EAST RUTHERFORD, N.J., April 6, 2018: Declining vacancies within Class B properties and market-wide increases in asking rents proved to be the two most-encouraging indicators amid an otherwise indifferent quarter in the Northern and Central New Jersey office market, according to Cushman & Wakefield. The first quarter of 2018 started off more slowly than expected, due in part to unexpected delays in finalizing a number of large transactions, combined with the recent return of several large blocks of vacant space to the state’s office inventory.

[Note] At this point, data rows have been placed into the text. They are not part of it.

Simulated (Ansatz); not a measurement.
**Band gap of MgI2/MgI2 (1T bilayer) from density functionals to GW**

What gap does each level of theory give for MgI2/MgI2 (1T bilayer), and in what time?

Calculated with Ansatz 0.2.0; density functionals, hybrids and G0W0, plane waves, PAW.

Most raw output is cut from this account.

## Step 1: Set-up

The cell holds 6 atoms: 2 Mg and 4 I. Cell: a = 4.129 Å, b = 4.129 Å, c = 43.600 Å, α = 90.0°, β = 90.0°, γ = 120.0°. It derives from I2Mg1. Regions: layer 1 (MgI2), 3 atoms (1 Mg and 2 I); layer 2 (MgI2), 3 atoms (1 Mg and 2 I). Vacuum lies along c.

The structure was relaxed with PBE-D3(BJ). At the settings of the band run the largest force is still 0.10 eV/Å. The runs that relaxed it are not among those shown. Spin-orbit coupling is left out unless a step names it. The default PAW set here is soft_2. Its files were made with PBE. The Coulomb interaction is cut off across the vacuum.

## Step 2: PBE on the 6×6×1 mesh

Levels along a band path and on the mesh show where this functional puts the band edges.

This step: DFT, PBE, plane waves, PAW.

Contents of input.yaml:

“While overall quarterly demand was down from previous quarters, market watchers were pleased to see asking rents in Class A assets reach record levels,” said Andrew Judd, Cushman & Wakefield’s New Jersey Market Leader. “Yet at the same time, the market sustained most of its year-to-date occupancy losses within Class A assets situated in four localities — the Hudson Waterfront, Bergen County, the I-78 Corridor and the Princeton/Route 1 Corridor.”
Only five new leases greater than 25,000 square feet (sf) closed during the quarter, and only two of those exceeded 50,000 sf, noted Jason Price, Cushman & Wakefield’s New Jersey Research Director. Yet renewal activity remained healthy, he said, as eleven tenants occupying more than 20,000 sf committed to staying at their current locations. The largest among them was a short-term, 91,235-sf renewal by AXA Equitable Life Insurance in Secaucus.
The Northern and Central New Jersey office market struggled to gain traction during the quarter, with vacancy ticking higher to 18.6 percent, a level 70 basis points (bps) above one year ago. The lethargic pace of large deal closings and the entry of some substantial vacant blocks combined to push net absorption into negative territory for Q1. Class B assets, fueled by tenants smaller than 10,000 sf, saw net absorption for the quarter finish at 190,574 sf. As a result, Class B vacancy declined 50 bps since year-end, to 16.7 percent. This category’s vacancy rate now stands at 16.7 percent, down from 18.5 percent during the first quarter last year.
The average asking rental rate continued to tick upwards, as higher-priced Class A space entered the marketplace and the Class B office market tightened. This dynamic pushed Class B rents nominally higher since last quarter. On a year-over-year basis, asking rents were up across all property types. Class A rents rose over that period by 5.5 percent to a highest-ever level of $32.86 per square foot (psf), while Class B rents climbed 3.2 percent to $23.74 psf. The Hudson Waterfront recorded a quarterly increase of 2.3 percent, leading all submarkets statewide at $45.21 psf. The Morristown submarket increased 1.9 percent, to $30.34 psf.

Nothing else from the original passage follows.